The Art of Specification
A specification that requires clarifying questions is a draft, not a specification.
This single test separates mill specs from every other requirements document you’ve written. The bar is high because the payoff is high: a spec that passes this test can be implemented without back-and-forth, without “what did you mean by…?”, without rework.
The Structure
Every mill spec has four sections that form a provable chain:
Requirements (R)
What the solution must achieve. Each requirement gets an ID, a description, and a status:
| Status | Meaning |
|---|---|
| core | Must be implemented. No ship without it. |
| must-have | Required but could be deferred to a follow-up. |
| nice-to-have | Valuable but not blocking. |
| out | Explicitly excluded. Saying “no” is a decision too. |
Approach (A)
How you’ll build it. Broken into parts, each describing a specific mechanism — a model change, an API endpoint, a UI component, a migration script.
Approach parts can be flagged with ⚠️ when uncertainty exists. These flags must be resolved before the spec is ready. You can’t ship ambiguity.
Criteria (C)
Testable conditions that prove each requirement is met. Not “it should work” — but “given X input, the system returns Y with status Z in under 500ms.”
Good criteria are:
- Binary — they pass or fail, no “kind of”
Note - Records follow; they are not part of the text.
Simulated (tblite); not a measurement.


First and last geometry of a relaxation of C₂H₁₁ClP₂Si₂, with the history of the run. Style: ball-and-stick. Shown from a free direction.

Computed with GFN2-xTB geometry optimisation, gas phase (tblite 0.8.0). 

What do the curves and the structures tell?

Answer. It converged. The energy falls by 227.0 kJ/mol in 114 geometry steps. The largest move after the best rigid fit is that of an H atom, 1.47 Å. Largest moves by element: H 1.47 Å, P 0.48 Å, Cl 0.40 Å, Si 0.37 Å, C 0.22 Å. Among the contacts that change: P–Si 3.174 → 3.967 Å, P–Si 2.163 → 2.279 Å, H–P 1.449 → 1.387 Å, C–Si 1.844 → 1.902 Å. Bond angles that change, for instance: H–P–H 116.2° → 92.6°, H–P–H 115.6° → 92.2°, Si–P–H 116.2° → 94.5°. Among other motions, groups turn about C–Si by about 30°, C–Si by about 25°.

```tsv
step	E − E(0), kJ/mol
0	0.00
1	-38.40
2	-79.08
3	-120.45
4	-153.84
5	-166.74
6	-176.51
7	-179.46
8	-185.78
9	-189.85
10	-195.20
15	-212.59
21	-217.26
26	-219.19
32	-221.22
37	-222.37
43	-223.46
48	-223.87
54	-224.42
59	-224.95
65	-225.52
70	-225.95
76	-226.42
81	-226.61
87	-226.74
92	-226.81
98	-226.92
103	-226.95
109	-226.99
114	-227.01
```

- Automated — they can be verified by a test command
- Independent — each criterion tests one thing
Coverage (R × A × C)
The proof matrix. Every core and must-have requirement must have:
- At least one approach part implementing it
- At least one criterion verifying it
If a row in the matrix has ❌ in the approach column or — in the criteria column, the spec isn’t complete.
The Workflow
Starting Fresh
/mill:spec "Add PDF export for monthly reports"
mill checks your project context, loads ground knowledge, and begins the conversation.
The Conversation
mill asks one question at a time, using structured options where sensible:
- What type of change? Feature / Bug / Task / Security
- What domain? Backend / Application / Website / Platform / Full-stack
- What’s the core problem? (your words)
- What must the solution achieve? (requirements emerge)
- How should we build it? (approach forms)
- How do we prove it works? (criteria crystalize)
A draft is saved early and updated as you go. You can stop mid-conversation and resume later — mill picks up where you left off.
Validation
Before publishing, mill validates your spec against the principles:
- Self-Containment — no statement requires external clarification
- Language Independence — describes what/why, not language-specific how
- Decision Completeness — no TBDs, all parameters bound
- Explicit Non-Applicability — omitted sections marked N/A with reason
- Coverage — all core/must-have requirements have approach and criteria
- No ⚠️ flags — all uncertainties resolved
Publishing
When validation passes, mill creates a GitHub Issue. The issue becomes the canonical spec. The local draft is deleted. One source of truth.
mill draft publish add-pdf-export --human
→ Published as issue #47
→ https://github.com/org/repo/issues/47
Domain Awareness
Specs include a domain that shapes execution guidance:
| Domain | mill Pays Attention To |
|---|---|
| backend | API design, error handling, data modeling, performance |
| application | Component architecture, state management, UX patterns |
| website | Page architecture, responsive design, Core Web Vitals |
| platform | Infrastructure-as-code, containers, observability |
| fullstack | All of the above |
Domain guidance isn’t just decorative. When mill ship implements a backend spec, it follows backend patterns. When it implements a website spec, it optimizes for Web Vitals and visual fidelity.
Observations During Drafting
As you draft, mill watches for gaps in your ground knowledge:
- A persona referenced but not defined (“As a finance admin…” — who?)
- A domain term used without a vocabulary entry
- A requirement that conflicts with a documented rule
- An entity implied but not in the schema
High-confidence gaps get written as observations automatically. Uncertain ones are collected and shown at the end for your review.
This is the learning loop in action. Drafting a spec doesn’t just produce a spec — it enriches the knowledge base.
The Loop Contract
Every spec ends with a loop contract:
## Loop Contract
**Test command:** `npm test`
**Stop conditions:** 20 iterations max
This tells ship exactly how to verify and when to stop. No ambiguity about what “passing” means.
Common Patterns
Bug Specs
Bug specs are surgical: what’s broken, what’s expected, how to reproduce, how to verify the fix.
Feature Specs
Feature specs are the most common. Requirements → approach → criteria, with coverage proving completeness.
Task Specs
Refactoring, migration, cleanup. Task specs focus on approach and before/after verification. Requirements are often simpler (“migrate from X to Y without regression”).
Security Specs
Security always wins classification. If a change has security implications, it’s a security spec regardless of what else it does. Security specs include threat model, attack vectors, and security-specific criteria.